The Right to Write is Julia Cameron's follow up book to The Artist’s Way, written especially for writers. Cameron includes more of her wisdom and encouragement, many fun and challenging writing exercises, as well as the staple Morning Pages and Artist Date suggestions made famous in The Artist’s Way.
The Right to Write was the first Julia Cameron book I read, and when I finished it I couldn’t wait to get hold of The Artist’s Way, which Cameron refers to often. I’m glad I own both books, although I suppose it’s not necessary as either gives plenty of exercises to get you off a block – enough that you don’t need to move on to another book and keep going. I enjoy the variation, though, and I like having one book for my artist side and one for my writer side.
The Right to Write is a bit more “in your face”, and less gentle and guiding than The Artist’s Way – more like a conversation and less like a tutorial. It’s as if Cameron feels she’s done the gentle teaching of a child to swim and now it’s time to say, “If you don’t swim, you’ll drown.” She offsets this tone with a number of meandering journal-like stories of her life and situations she’s faced that illustrate her point. It’s very much like listening to a wise aunt, in whose footsteps you’re attempting to follow, mirrored in the stories she tells about lessons learned from her grandmother. She even shares some of her poetry.

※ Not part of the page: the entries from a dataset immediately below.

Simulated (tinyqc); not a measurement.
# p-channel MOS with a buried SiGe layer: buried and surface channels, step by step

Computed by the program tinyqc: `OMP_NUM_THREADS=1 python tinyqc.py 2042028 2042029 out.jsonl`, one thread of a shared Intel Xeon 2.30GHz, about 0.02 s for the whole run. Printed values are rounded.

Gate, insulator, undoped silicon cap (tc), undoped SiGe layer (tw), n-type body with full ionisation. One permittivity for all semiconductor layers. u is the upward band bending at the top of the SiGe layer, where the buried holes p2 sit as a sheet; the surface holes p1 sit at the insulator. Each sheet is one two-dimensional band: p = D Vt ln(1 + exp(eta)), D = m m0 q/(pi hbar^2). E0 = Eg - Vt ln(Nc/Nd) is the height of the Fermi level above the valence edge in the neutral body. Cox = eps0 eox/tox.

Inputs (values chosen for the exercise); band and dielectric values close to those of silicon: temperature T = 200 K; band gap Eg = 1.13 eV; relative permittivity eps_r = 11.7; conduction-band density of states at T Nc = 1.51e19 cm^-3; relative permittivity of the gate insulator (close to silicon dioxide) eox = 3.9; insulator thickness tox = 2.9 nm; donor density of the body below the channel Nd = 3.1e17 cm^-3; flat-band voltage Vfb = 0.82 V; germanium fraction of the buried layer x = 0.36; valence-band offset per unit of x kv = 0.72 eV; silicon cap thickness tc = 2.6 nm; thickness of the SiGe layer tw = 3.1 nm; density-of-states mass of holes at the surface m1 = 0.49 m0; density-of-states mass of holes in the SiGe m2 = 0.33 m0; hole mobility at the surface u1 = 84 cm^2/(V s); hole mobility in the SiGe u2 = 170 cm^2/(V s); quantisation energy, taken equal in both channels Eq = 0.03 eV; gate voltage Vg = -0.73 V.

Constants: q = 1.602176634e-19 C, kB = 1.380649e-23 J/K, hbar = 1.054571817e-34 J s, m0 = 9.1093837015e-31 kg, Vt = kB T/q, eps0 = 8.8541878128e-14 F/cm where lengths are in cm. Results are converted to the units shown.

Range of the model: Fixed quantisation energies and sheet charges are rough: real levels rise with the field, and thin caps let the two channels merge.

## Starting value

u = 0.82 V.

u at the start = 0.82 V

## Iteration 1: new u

Cameron asks some important and probing questions in this book. For example, if you had a great stretch of time open to you, would you use it to write that book you’re longing to write? Or would you waste it on being blocked? Do you have an inner voice telling you you have nothing to write about? Do you believe that you are a writer? Does your writing take up too much space in your life?
The Right to Write is well worth a read, and is likely to be a book you'll refer to often.